Right when increasing mortgage interest rates were having the effect of slowing the pace of real estate the closing of the federal
goverment has caused overall demand for home purchases to slow. Further, the effect is a decline in loan demand and consequently a
a decline in rates.
The increase in the pace of average sale prices of homes locally has also declined.
Penobscot County home sales for September of 2011 reached 27.7 million dollars and increased 13.2% to 31.3 million in September of 2012. During the same period the average home sale price increased 2.5%. Sales for September 2013 increased by 36% compared to September of 2012 to 42.8 million with the average home price increase slowing to a 1.2% pace.
The average sale price of homes sold in Penobscot County in September of 2011 was $121,400 and increased to $124,280 in September of 2012. The 1.2% rise in the average sale price from September 2012 to 2013 placed the average sale price at $125,900.
Spending authority for most of government expired midnight Septermber 30, 2013 causing many offices and programs of the federal government to shut down.
This means many government programs, including some that impact housing and mortgage programs may be affected, either suspended or slowed due to the lapse in funding. The FHA (Federal Housing Administration) participates in providing mortgage financing for nearly 15 percent of home purchases nationally. Its Office of Single Family Housing will endorse new loans under current multi-years appropriation authority in order to support the health and stability of the U.S. mortgage market.
New applications through the FHA may be impacted if there are requirements for lender information from the Internal Revenue Service. Otherwise local lenders seem cautiously positive about the availability of government loan guarantees and their important role in the financing of single family homes.
Realtors report that the overall uncertainty created by the interruption of government services is not positive for the general mood of consumers. On a national level there has been a general decline in mortgage loan demand which has been significant enough to cause mortgage interest rates to soften. Most, however, are confident that this interruption will be over shortly and at the very least might provide a lower monthly mortgage payment for those who are currently entering contracts to buy homes!

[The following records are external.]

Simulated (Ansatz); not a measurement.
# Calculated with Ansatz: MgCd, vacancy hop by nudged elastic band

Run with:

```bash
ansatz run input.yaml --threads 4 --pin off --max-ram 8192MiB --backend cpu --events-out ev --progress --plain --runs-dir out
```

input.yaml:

Nationwide Pending Home Sales slowed in August, with tight inventory conditions, higher interest rates, rising home prices and continuing restrictive mortgage credit impacting the market, according to the National Association of REALTORS®.
The Pending Homes Sales Index, a forward-looking indicator based on contract signings, eased 1.6 percent to 107.7 in August from a downwardly revised 109.4 in July, but remains 5.8 percent above August 2012 when it was 101.8; the data reflect contracts but not closings. Pending sales have been above year-ago levels for the past 28 months.
Lawrence Yun, NAR chief economist, said the decline was expected following elevated levels of closed existing-home sales at the end of summer. “Sharply rising mortgage interest rates in the spring motived buyers to make purchase decisions, culminating in a six-and-a-half-year peak for sales that were finalized last month,” he says. “Moving forward, we expect lower levels of existing-home sales, but tight inventory in many markets will continue to push up home prices in the months ahead.”